Italy’s deep-rooted domestic soccer crisis reached a breaking point on Tuesday night. The national team officially failed to qualify for the 2026 World Cup. Reduced to 10 men, Italy suffered a catastrophic penalty shootout defeat to 66th-ranked Bosnia and Herzegovina in Sarajevo. This cements their third consecutive absence from the tournament.
The historic collapse leaves a nation grappling with a bleak new reality. What was once considered an unthinkable fluke in 2018 has solidified into an institutional norm. The failure is driven by severe scheduling conflicts and a domestic league prioritizing television revenue over national team preparation.
On Wednesday morning, the domestic fallout was swift. Major national papers heavily condemned the failure, according to a detailed report covering the media backlash. A front-page editorial in La Gazzetta dello Sport famously branded the elimination “the third apocalypse.” The publication grimly noted that the catastrophe has “lost its sense of shock” and become an expected routine in the world of sports.
Head coach Gennaro Gattuso accepted the blame for the defeat. Speaking after the match, a visibly emotional Gattuso stated his squad didn’t “deserve this beating” and highlighted the blown opportunities on the pitch.
Italy has not won a World Cup knockout match since they won the entire tournament in 2006. The team was eliminated in the qualifying playoffs by Sweden in 2018, North Macedonia in 2022, and now Bosnia and Herzegovina in 2026.
The Broader Impact
The Italian media’s rhetorical shift from viewing World Cup absences as a crisis to accepting them as the new norm represents a massive psychological downgrade for a traditional global powerhouse. The underlying catalyst driving this persistent decline points directly to systemic issues within Italian soccer governance.

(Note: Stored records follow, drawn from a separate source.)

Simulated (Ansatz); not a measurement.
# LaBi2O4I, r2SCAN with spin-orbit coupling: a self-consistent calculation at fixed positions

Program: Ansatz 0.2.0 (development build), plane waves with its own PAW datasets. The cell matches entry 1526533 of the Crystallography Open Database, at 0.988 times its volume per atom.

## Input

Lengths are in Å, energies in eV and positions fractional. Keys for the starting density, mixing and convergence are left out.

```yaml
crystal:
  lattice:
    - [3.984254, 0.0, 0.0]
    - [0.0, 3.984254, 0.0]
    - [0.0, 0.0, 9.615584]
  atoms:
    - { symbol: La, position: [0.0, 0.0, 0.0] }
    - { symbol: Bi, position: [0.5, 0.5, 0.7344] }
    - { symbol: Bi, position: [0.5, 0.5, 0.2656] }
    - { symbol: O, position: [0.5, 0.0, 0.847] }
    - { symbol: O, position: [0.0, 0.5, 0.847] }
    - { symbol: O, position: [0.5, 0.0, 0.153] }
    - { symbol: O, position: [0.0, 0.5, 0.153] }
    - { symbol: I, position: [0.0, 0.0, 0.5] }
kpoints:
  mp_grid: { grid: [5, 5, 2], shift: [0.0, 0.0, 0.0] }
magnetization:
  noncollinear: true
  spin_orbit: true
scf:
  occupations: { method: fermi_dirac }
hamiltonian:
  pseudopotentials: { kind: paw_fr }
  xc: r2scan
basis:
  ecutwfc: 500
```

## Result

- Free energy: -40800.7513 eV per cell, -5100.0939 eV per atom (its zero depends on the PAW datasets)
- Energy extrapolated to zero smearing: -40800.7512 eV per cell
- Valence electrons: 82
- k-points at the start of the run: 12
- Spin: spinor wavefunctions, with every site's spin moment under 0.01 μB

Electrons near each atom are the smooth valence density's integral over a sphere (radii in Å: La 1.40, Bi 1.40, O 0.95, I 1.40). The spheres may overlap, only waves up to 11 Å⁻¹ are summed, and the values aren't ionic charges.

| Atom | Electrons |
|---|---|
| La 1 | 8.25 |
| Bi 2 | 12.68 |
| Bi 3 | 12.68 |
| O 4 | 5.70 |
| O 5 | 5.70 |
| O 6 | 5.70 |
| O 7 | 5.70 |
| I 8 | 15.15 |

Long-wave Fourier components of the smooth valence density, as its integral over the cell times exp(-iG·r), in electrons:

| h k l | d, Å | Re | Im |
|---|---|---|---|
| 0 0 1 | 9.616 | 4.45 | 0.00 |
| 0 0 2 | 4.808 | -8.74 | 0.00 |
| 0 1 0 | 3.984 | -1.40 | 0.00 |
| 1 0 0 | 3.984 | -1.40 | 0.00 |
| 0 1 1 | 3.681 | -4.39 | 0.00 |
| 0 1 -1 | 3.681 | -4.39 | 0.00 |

National team coaches have continuously lobbied for expanded training camps outside of preset FIFA international windows. Under intense pressure from TV rights holders, Serie A has repeatedly refused to adjust league schedules. This institutional friction peaked just days before the playoff. A high-stakes Fiorentina versus Inter Milan match featuring multiple Italian national players was scheduled for Sunday night. This left players exhausted just hours before the national training camp opened on Monday.
Bosnia and Herzegovina successfully secured a historic advancement. Meanwhile, Serie A and its domestic TV broadcasting partners are currently facing immense public scrutiny. The national team’s woe perfectly mirrors the broader decline of Italian club soccer in Europe, where all four Italian clubs were eliminated before the quarterfinals of this season’s Champions League.